The political parties - Conservative, Labour and Liberal are the three largest ones, and there are many smaller ones, with this diversity of representation existing to such a degree that a single party having a majority of the Imperial Parliament is regarded as almost an impossibility - tend to be led by strong, capable leaders, as they have many good candidates to choose from. Being a Member of the Imperial Parliament is a highly-prestigious position in any right and so the parties are very capable of finding highly-qualified candidates for both party positions and cabinet positions, resulting in a "Imperial political class" that is almost entirely drawn from highly-qualified men and women, an environment that has encouraged the parties to look out for who might be the next great leader. Originally the leaders tended to come from British backgrounds, but starting with the Depression-era years and particularly during the Imperial Prime Ministerships of Winston Churchill (1934-1942), Jan Smuts (1942-1946) and Clement Attlee (1946-1951), the best from the Empire began entering the Cabinets of the Imperial Parliament, a tradition that grew far beyond the first Dominion-born Prime Minister (Smuts) to include a great many of the best from the Empire. Conservative successor, Anthony Eden (1950-1955), was followed by Canadian Lester Pearson (1955-1964), who was then followed by the first Australian Imperial Prime Minister, Gough Whitlam, who assumed the post in May 1964.
Imperial Prime Ministers
Joseph Chamberlain - 1902-1906
Henry Campbell-Bannerman - 1906-1908
Herbert Henry Asquith - 1908-1916
David Lloyd George - 1916-1924
Stanley Baldwin - 1924-1929
John Robert Clynes - 1929-1934
Winston Churchill - 1934-1942
Jan Christiaan Smuts - 1942-1946
Clement Attlee - 1946-1950
Anthony Eden - 1950-1955
Lester Pearson - 1955-1964
Gough Whitlam - 1964-1970
Tommy Douglas - 1970-1974
Robert Stanfield - 1974-1982
Edward Heath - 1982-1986
Robert Hawke - 1986-1991
Nelson Mandela - 1991-1998
Edward Broadbent - 1998-1999
Tony Blair - 1999-2008
David Cameron - 2008-2014
Justin Trudeau - 2014-2018
Jacinda Ardern - 2018-present
 Resigned due to health issues, remained in War Cabinet under Smuts, remained as a member of the Imperial Parliament until 1962
 Retired in an attempt to not bog his party down during an election, Heath's victory seven weeks later was proof this plan worked
 Retired at Age 80
As I've suggested somewhere on here before, I like the idea of Britishness becoming an international identity rather than something solely associated with our damp little islands off the coast of Europe. If 'British' was unacceptable, I'm assuming that the word 'Imperial' would be dropped at some point in the 50s and some sort of United Commonwealth Federation would take its place? I can imagine Trudeau and Ardern being Commonwealth Prime Ministers, but Imperial Prime Ministers? Not so sure.

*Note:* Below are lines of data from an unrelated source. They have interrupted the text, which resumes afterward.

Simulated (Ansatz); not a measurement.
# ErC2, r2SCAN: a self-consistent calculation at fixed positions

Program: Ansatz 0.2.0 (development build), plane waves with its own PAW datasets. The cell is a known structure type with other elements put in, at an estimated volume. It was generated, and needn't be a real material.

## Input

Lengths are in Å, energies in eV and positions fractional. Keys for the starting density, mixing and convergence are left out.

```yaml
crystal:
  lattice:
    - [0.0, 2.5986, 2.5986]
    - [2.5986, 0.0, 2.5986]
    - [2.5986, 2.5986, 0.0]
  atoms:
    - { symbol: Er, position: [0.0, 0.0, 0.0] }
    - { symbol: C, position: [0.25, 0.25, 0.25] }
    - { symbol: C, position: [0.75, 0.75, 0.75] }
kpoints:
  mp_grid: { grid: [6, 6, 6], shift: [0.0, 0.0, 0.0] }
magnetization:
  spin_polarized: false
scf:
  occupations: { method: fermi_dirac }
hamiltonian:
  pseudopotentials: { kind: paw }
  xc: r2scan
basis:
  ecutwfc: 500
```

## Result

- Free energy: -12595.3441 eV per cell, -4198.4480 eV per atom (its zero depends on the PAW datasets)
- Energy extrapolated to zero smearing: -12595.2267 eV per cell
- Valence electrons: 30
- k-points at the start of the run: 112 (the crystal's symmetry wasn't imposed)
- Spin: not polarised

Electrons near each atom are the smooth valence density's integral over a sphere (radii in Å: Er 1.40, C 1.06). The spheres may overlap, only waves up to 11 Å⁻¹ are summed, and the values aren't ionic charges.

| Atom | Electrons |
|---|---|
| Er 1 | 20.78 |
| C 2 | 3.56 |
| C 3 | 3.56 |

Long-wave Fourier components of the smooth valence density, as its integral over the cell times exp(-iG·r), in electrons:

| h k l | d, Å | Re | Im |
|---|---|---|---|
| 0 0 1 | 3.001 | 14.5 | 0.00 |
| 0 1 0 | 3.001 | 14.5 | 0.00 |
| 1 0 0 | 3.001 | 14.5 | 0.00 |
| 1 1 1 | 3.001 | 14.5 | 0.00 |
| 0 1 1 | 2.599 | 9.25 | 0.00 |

I like the idea of India being attached at the hip to the 'UCF' (or the UCF being joined at the hip to India) but being a free federal republic that is able to pursue its own course and being TTL's analogue of China. Maybe it's China that gets partitioned between the CCP and the KMT and India remains united if federalised? Can we butterfly all the horrors of Indian partition in that way?
Come to think of it, what you've laid out here might butterfly quite a few horror stories of the 20th and 21st centuries that can be traced back to the aftermath of Empire: Palestine (obviously), the Troubles, Indian Partition, violence in Cyprus, apartheid. Didn't Ireland go through a dominion phase before the establishment of the Republic or am I misunderstanding? I think Dominion status for the home nations/home rule all round would be something that would allow the Commonwealth Parliament to have a chance of being seen as a proper supranational institution rather than an extension of domestic British arrangements - which long term would be a disaster for such an organisation.
The idea of the UCF being an industrial powerhouse is an attractive one. I would hope its continuing military might would be a relatively benign influence and perhaps a counterweight as well as a partner to American hard power.
And yes, I think Canada had the potential to be an absolute rugby superpower. Not sure I can see cricket being played there though, although I did visit the Sticky Wicket pub in Victoria last year!